After it was established that I was now truly disgruntled with the FDC party leadership in 2010, I started hearing tales that I would never have been told during my honeymoon phase with the opposition. I heard of backstabbing stories between and amongst party stalwarts that would put Brutus to shame. I listened and I hurt and then I listened some more. I thought of the decade spent fantasizing about a glorious future when the forces of change finally realized their goal. I had been such an idealist and unapologetic optimist but now started wondering if my ten years of poverty-stricken activism abroad had been wasted. My advocacy writing was immediately impacted because I could not advocate for any cause in which I did not have confidence. My regular opinions in the Ugandan press had been inspired by the unwavering belief that the opposition and its allies could deliver good governance and equitable opportunities where the government had failed. After experiencing electoral malpractice laced with gleeful malice within my own party, the seeds of doubt were planted that moderated my confidence and naivety. My writing became more cautious and less frequent. The positive outcome of this process was that I now clearly appreciated why we needed to build strong democratic institutions that could protect us even from the very individuals who build them.
Two women came to mind as I weathered the primaries storm in FDC. The first was Miria Matembe a former Minister of Ethics in President Museveni’s government who had fallen out of favor for opposing the removal of presidential term limits which paved the way for the incumbent to run for the presidency for as long as he wished. Following her falling out of favor, Miria Matembe not only lost her ministerial post she also lost her Parliamentary seat as women’s representative for Mbarara District in the 2006 elections. She had run and lost as an independent candidate against Emma Boona the candidate of the National Resistance Movement party.

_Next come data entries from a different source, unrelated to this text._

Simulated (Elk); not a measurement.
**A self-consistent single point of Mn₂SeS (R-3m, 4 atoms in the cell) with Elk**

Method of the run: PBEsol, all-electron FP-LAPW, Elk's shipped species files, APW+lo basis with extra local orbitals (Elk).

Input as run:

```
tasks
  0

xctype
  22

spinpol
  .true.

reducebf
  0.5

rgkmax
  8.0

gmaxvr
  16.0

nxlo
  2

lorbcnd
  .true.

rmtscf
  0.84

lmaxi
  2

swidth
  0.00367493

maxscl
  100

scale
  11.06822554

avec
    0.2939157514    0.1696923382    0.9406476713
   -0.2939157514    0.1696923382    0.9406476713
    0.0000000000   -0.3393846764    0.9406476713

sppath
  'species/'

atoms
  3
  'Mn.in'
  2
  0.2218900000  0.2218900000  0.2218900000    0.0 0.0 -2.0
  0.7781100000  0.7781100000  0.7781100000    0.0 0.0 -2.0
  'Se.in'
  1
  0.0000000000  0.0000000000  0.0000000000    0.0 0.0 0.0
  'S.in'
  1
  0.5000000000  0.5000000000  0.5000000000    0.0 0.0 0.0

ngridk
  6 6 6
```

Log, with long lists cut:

In the Spring of 2006 Miria was awarded the Reagan-Fascell Fellowship for democracy activists and practitioners and she came to Washington DC at the time I was working in close by Bethesda, MD with the Womens Learning Partnership. We interacted with the same group of democracy activists, attended the World Movement for Democracy meeting in Istanbul, Turkey and spent a lot of time together both professionally and socially. She invited me to share the podium and comment on her final presentation at NED: “Participation in Vain: The Betrayal of Women’s Rights in Uganda”
During our many conversations I asked her why she had not embraced FDC like some other dissenting legislators and why she had decided to go it alone as an independent Parliamentary candidate. I tried to convince her that there was room for her in FDC women’s leadership if she would only join us. Miria told me that I did not understand FDC and it was no longer the Reform Agenda that I dreamed of. She told me she was not prepared to engage in petty squabbles for leadership positions in an opposition party. When I seemed not to grasp her meaning, Miria explained using an analogy, that when a woman goes through a bad divorce, she should not rush into the arms of another man. She should take her time to understand the reasons that caused her first marriage to fail before getting betrothed again. I understood the analogy alright but still did not fully grasp why she was being so cautious about joining the opposition party that stood for all the issues that she expounded so passionately. My tribulations with FDC colleagues in Nakawa finally helped me fathom what her wise political mind had discerned years before when I had no clue.
The other woman who came to mind was Beti Kamya my old time buddy from the Elect Kizza Besigye Task Force. Beti had fallen out of favor with the FDC leadership in 2009 and been formally expelled by the party in 2010. I followed the saga from my US exile in pain and disbelief. Beti had stayed behind and weathered many storms after the 2001 elections when some of us fled the country. Beti Kamya, like me served as special envoy in Dr. Kizza Besigye’s office and was a strong activist during the Reform Agenda days. She had held the Reform Agenda banner high and remained an outspoken activist when most people disappeared from the opposition scene. She was rewarded with a Parliamentary seat by the people of Rubaga North in 2006. She had failings like all mortals and one was quite familiar. She assumed that everyone in the opposition appreciated her hard work and contribution and therefore she had earned the right to be recognized and rewarded by her peers. It is a threshold that is unconsciously crossed by many ardent activists – a sense of entitlement sneaks up on us and we fail to appreciate the resentment that this causes some colleagues. Their natural reaction then become to pull us back down to earth where we belong and in Beti’s case they executed sweet revenge with such brutality it left her wounded and the party scarred. Beti fell out with FDC in 2009 after a bitter row over the succession for party chairman, after Sulaiman Kiggundu died and she sought to replace him. Her ambitions were gleefully thwarted by party colleagues and she left.
When Beti learnt of my woes in Nakawa, she invited me for a cup of tea at Protea Hotel in Kololo. She had a wry smile on her face as she reminded me of the numerous phone conversations in which I had begged her not to leave the party. She may not have verbalized it but her eyes were saying: ‘I told you so!’ She spared me the sarcasm and we enjoyed a good laugh and catching up with each other’s lives. Then she invited me to join a party that she had founded after being expelled from FDC, the Uganda Federal Alliance. She advised me that it was time to step off the FDC bus as it had taken a new direction from the one we originally thought it would take. Now I understood this analogy and I knew exactly where she was coming from, but I was weary of jumping off buses that were losing their course and I told her as much. It was time to manage the navigation of the bus I was on without necessarily jumping off. We parted with a hug and went back to do whatever we could to try and steer the course of our respective buses and hopefully make a contribution towards good governance; the issue that had brought us together in the first place.
At 50 I know that political engagement can be brutal in a very public and unforgiving way and I salute all those women who step up to participate in politics in our chauvinistic and patriarchal society.